Well, this is precisely by what I mean by "how you define the supernatural." As an example, you referred to the "classical states of mysticism." Well, there are theoretical physicists that have made parallels between "Brahman," the "ultimate reality" as described in Hinduism and the "11-dimensional hyperspace" of M-theory.
If you look closely into notions about M-theory and ideas born out of the mystical experience, such as "Brahman" in Hinduism, there is without a doubt striking similarities. It's often said that Brahman is the "unmanifest whole" and these higher dimensions in M-theory reside in "hyperspace." This may be two ways of saying essentially the same thing. It's as though both the mystic and the physicist have arrived at the same conclusion about the universe/multiverse. The only difference is that the physicist found his way intellectually to his conclusion while the mystic found his way intuitively to the conclusion. And the difference between the concepts "Brahman" and "11-dimensional hyperspace" is that the mystic uses "Brahman" to also point to an experiential phenomenon while the physicist points to an intellectual model. So, that the physicist only understands "11-dimensional hyperspace" purely through a conceptual model while the mystic understands "11-dimensional hyperspace" as a direct experience, a powerful intuition.

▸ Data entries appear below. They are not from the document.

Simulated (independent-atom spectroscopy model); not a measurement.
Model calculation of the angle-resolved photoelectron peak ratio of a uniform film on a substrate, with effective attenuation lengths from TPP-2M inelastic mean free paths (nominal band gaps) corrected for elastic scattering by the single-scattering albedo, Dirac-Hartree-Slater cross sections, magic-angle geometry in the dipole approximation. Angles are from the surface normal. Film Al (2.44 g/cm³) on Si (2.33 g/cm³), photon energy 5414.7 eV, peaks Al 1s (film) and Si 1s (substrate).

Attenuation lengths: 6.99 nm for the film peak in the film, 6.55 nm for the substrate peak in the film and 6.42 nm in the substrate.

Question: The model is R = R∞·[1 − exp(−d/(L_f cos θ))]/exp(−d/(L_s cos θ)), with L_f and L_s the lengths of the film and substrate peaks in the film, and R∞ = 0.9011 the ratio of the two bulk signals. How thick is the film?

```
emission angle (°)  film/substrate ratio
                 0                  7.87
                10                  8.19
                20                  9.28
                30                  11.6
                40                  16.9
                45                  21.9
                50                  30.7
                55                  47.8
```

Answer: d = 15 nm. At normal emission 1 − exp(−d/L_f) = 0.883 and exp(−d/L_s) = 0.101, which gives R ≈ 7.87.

I'm not sure if you've read Michael Talbot's book "The Holographic Universe." Talbot explores these ideas through mysticism and speculates how such things as ESP or telepathy could be possible through this "holographic" interpretation which is heavily inspired by string theory and M-Theory. In other words, we'll take paranormal for example since you've mentioned "ghosts." Instead of imagining "apparitions" as ordinarily conceived, say as in a "ghost." Most people's concept of "ghosts" are kind of like residual energy or a lingering soul of the dead or something like that. Now, if you posit Huge Everett's many-worlds interpretation, that parallel in time and space to our own universe are myriads of universes all existing simultaneously, so that you could have another universe very similar to and parallel to our own, then what you witness is not the ghost of your dead relative, but instead a glimpse into a parallel reality where someone who is atomically every way like your dead relative only that they're alive and well and didn't suffer the same fatal fate in their universe. Now, I don't hold Talbot to any high-esteem, but I do enjoy the read and how he plays with these ideas. Even Kaku explores stuff like this in his books, and in fact, even he's mentioned an example similar to this one, but points out that because of the phenomenon of 'quantum decoherence,' we cannot glimpse into parallel realities. I have a link below that sort of goes over this, if you're interested. Notice George Noory's question to Kaku, "What if that tuning device gets out of kilter?" Well, this has always been the claim of some psychedelicists.